BHS is in administration: Here’s what analysts say was to blame (and what the future holds)
BHS is in administration having notched up £1.3bn in debt, it has been confirmed this afternoon.
Duff & Phelps has been appointed to handle the iconic retailer's administration, with managing directors Phil Duffy and Benjamin Wiles sounding confident about finding a new buyer.
City A.M. understands more than 30 enquiries have already been made, and now that the £571m pension liabilities have been transferred, the 88-year-old department store chain is thought to be an attractive proposition.
But what took the business to this stage – and could a new owner really turn its fortunes around? Here's what retail analysts are saying today….
Conlumino figures show the extent of the problem, with BHS' proportion of footfall from clothing shoppers dropping from 13.4 per cent in 2000 to 8.2 per cent last year, and market share of spend almost halving from 2.3 per cent to 1.4 per cent.
Read more: Who has blood on their hands when it comes to BHS?
Neil Saunders, chief executive of Conlumino, said BHS had failed to keep up with changing tastes and rising competition from the likes of Primark and TKMaxx, and even being unable to keep pace with the likes of Debenhams or Marks & Spencer.
"A firm that lacks relevance but has a sound financial footing has a chance of reinvention. A firm that has relevance but lacks a sound financial footing has a chance of attracting investment. Sadly, BHS has neither," he said.
"It is a firm that is out of step with modern consumer tastes, which lacks the finances to enact the major changes required. As such, it is now a retailer that is out of time."
Phil Dorrell, partner of consultant Retail Remedy agreed. "We might love the BHS brand but when was the last time you shopped in a store? Lose sight of your customer and you lose sight of your business.
"The attention has all been on the debts of the business but the ongoing strategy of BHS has been neglected. There isn't a reason to shop there. The supermarket offers tick all the boxes that BHS once owned and without a radical change in proposition there just isn't a space for BHS to occupy."
Joe Rundle, head of trading at ETX Capital, said BHS' troubles suggested a wider issue at play that could hurt other British retailers.
"Even if a buyer can be found for the chain, there is trouble on the high street as consumer sentiment is nowhere near as strong as it looks. It’s not just BHS that’s suffering – shares are down sector-wide over the last 12 months – reflecting investor caution about an industry that’s increasingly dependent on cheap credit and little else to drive it," he said.

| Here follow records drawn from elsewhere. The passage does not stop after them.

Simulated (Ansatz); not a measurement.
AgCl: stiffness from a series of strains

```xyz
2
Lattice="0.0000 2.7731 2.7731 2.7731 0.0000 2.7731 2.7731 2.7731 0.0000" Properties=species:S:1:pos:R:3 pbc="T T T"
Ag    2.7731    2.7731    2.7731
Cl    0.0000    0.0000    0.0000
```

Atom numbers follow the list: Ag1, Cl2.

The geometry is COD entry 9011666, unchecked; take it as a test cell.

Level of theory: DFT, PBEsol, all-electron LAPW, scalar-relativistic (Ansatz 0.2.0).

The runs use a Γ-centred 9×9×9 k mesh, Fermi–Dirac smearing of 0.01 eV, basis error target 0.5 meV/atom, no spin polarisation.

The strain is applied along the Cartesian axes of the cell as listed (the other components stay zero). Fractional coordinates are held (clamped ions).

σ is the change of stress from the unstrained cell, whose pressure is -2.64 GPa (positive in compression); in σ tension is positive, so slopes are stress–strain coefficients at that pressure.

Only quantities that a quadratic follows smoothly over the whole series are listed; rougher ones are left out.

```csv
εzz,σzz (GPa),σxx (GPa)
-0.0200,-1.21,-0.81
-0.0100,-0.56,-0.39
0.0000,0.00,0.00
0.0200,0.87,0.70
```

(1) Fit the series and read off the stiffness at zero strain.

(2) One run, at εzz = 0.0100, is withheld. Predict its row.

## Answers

"BHS may have been another Woolworths that struggled to adapt to the new retail world. But the same pressures that squeezed the life out of BHS are being felt across the UK retail sector today."
Julie Palmer, partner and retail expert at Begbies Traynor, agreed, noting that BHS' failure to raise enough proceeds from the sale of leases meant "a key plinth of the group's rescue was knocked out from under them".
“Sadly, as an underperforming brand that simply hasn't kept up with the pace of change in the retail sector and requires major investment, it looks increasingly unlikely that any buyer will be brave enough to salvage the business in anything like its current form," she added.
Industry lobby group, The British Retail Consortium (BRC), said the loss of another well-known high street retailer "should sharpen our focus" to what is going on in retail in the UK, with the rate of change only set to pick up the pace as shopping shifts increasingly online, property leases come up for renewal and the cost of labour rises.
“These effects could mean there are as many as 900,000 fewer jobs in retail by 2025, but those that remain will be more productive and higher earning.
“Our recent work on the future of retail’s workforce has found that store closures on UK high streets and town centres could exacerbate the impact on employment in already fragile communities with weaker regions and the most vulnerable low paid staff most at risk," a spokesperson said.
Property firm Knight Frank has warned that while BHS is more likely to be the exception rather than the rule, there could nevertheless be further retail casualties in the coming months.
Retail casualties this year already include Brantano, the shoe chain which was bought back last month by its previous owner Alteri through a prepack administration, and the tailor Austin Reed, which filed it intention to appoint administrators last week.
"The UK retail market is in the throes of structural change and continued price deflation is effectively keeping the market in a straight jacket – retailers are having to run ever harder just to stand still. Retailing is the survival of the fittest and BHS was left wanting. It won’t be alone," Knight Frank's head of retail research, Stephen Springham.
He added that while there is unlikely to be rampant demand for all of its stores, there will be interest in individual sites from the likes of Sports Direct, H&M, Zara, Superdry, Primark and other budget retailers.